Someone: how are you?
Me: thanks, you too.
Dodgeball in gym class…
because life wasn’t already hard enough when I was 12.
cop: “sir im afraid your dog is too cool for this neighbourhood”
me: [turns his little baseball cap round right way]
cop: “ok that’s better”
Me: I need to pee
Everyone else in the Trojan horse: shh
Re: recent conversation about which of your cats is the convicted felon
My most impressive dance move is carrying a watermelon.
[Tim Burton tries baseball]
COACH [rubs eyes]Got it now
T: Yes
C: Ok. Pitch
T: A dark haunted tale starring Johnny De-
C: I’m gonna kill him
DETROIT: im doing a secret show at 8pm tonigt at a small club dowmtown! mesage me for details!!!
ME: omg a talkimg city
interviewer: you have a 3 year gap on your resume that just says “vengeance”
me:
interviewer:
me: you don’t remember me do you?
her: i hate ultimatums
me (thought she said “old tomatoes”): well i love them, so time to decide. it’s them or me.
My ex was a true professional.she said “you are fired” when we broke up.
$19.99 because $20 is an outrageous amount of money!
coach: what are you doing???
me: you said do 50 singles
coach: singles means jump rope, not 50 tacos
me, mouth full of tacos: wull ith’s too late now brad!

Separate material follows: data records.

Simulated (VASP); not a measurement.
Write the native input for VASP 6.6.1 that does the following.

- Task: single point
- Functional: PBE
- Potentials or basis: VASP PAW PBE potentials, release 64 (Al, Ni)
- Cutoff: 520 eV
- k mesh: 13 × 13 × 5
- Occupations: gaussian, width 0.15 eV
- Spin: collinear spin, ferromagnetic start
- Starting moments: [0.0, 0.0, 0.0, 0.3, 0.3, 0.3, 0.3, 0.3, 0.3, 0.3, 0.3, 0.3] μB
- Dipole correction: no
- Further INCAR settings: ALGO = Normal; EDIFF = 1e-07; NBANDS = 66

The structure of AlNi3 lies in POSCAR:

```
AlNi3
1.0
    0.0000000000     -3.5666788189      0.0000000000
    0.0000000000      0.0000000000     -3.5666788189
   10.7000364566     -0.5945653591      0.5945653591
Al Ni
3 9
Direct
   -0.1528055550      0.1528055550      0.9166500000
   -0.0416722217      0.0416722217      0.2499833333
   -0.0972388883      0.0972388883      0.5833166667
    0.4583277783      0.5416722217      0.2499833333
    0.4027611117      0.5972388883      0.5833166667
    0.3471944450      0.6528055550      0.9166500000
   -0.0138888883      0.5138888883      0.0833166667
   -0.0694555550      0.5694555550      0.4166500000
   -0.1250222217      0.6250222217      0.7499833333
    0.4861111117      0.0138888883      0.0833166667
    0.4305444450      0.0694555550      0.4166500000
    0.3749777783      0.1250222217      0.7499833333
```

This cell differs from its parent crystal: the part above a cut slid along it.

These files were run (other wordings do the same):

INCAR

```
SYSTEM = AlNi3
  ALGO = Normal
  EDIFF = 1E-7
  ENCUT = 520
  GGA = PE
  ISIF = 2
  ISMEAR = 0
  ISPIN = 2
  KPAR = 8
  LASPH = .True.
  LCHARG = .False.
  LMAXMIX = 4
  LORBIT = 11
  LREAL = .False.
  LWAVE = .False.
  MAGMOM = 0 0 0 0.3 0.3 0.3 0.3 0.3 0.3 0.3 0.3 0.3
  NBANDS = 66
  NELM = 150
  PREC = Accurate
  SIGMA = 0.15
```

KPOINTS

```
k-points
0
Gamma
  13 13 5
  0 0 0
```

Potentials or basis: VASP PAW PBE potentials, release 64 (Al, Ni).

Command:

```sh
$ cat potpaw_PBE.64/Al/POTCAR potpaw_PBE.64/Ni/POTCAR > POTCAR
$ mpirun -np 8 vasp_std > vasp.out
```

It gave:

One day we will tell our grandkids how far we had to scroll to get to the recipe.
Me in tagged photos
i woke up haunted by when a girl DMed me on here to say “how do u know my bf”. i said “we’re just mutuals. i don’t really know him”. she responded and said “well i read all of ur DMs to him”. i went to look at my DMs with him and they were us going back and forth ranking seltzer
Oxford comma: I had eggs, toast, and orange juice.
University of Phoenix comma: I had, eggs toas,t and, orange juice,
Remember: If you don’t post a first-day-of-school picture of each child on Facebook, the state will come and take your kids away.
stopping the microwave at 0:01 is the closest I’ve come to being in a Michael Bay movie.
A man drove his expensive car into a tree and found out how a Mercedes bends
Gosh, some tweeters are super nice.
One guy offered to trim my tree and another one wants to stuff my stockings!
great news: all my boxes arrived
terrible news: all my boxes arrived
I wanna get in touch with those teachers who told me that I have potential, and be like, “Ha! I didn’t amount to anything! In your face!”
In Bakersfield, California, it is illegal to have sex with Satan without a condom.
optimus prime: did she just wink at me?
me: i think she’s turning left
I told the 8 clowns in a tiny cop car to “clown arrest me! Take me to clown jail!” And they did. Bail has been set at 150 banana cream pies.
My spouse claims to be a good driver, but there’s no way the dog got all these tickets
My friend tripped and fell, ran into a tree and broke her nose on her morning run this morning. I reminded her, I maybe got a little out of breath, but didn’t hurt anything eating cheesecake in bed.
ME: Ask me what the three most important things about egg storage are
WIFE: No. You’re just going to say something stupid
ME: I promise I won’t…Just ask me
WIFE: Okay, fine. What are the three most important things about egg stor-
ME: Yokation, yokation, yokation.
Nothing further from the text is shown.